Instead of relying on conventional sensors, these devices use clouds of atoms cooled to near absolute zero. At those temperatures, atoms start to behave strangely — acting as both particles and waves. As the atoms “fall” through a sensor, their wave patterns shift in response to acceleration. Using what’s effectively an ultra-precise optical ruler, the system can read these changes with extraordinary accuracy, without needing satellites at all.

Is it really too much to place a 50p zigbee proximity sensor, at 100m intervals along a line, and mesh them together?

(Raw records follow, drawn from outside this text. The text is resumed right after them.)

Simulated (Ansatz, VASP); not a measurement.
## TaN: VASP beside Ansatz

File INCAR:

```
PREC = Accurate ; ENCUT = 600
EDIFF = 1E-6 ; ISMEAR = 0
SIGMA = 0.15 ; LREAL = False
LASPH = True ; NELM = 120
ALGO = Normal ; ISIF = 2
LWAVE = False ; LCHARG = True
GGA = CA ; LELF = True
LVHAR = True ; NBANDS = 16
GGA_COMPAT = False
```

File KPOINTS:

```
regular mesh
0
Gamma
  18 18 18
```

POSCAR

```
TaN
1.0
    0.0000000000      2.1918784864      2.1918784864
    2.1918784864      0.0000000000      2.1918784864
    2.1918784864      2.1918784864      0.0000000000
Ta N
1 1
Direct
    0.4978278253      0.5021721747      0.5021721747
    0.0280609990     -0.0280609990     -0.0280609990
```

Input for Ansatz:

The totality of tube line sprawl is near 400km[0]. Quick math:

  • 400e3/100 = 4000 sensors needed
  • 4000 * £0.50 = £2,000

There, I just saved the goverment a million quid

0: https://en.wikipedia.org/wiki/London_Underground_infrastructure#Lines

[–] Dupelet@piefed.social 3 points 2 days ago

Or just put a standard accelerometer on a train and recalibrate automatically at each station. Wtf is this quantum mechanic use case

[–] socsa@piefed.social 2 points 2 days ago

I'd be more interested if they managed to invent tube trains which defy the rules of quantum mechanics.

[–] Eheran@lemmy.world 2 points 2 days ago

Fucking 2(!) videos start playing on that site, what the fuck.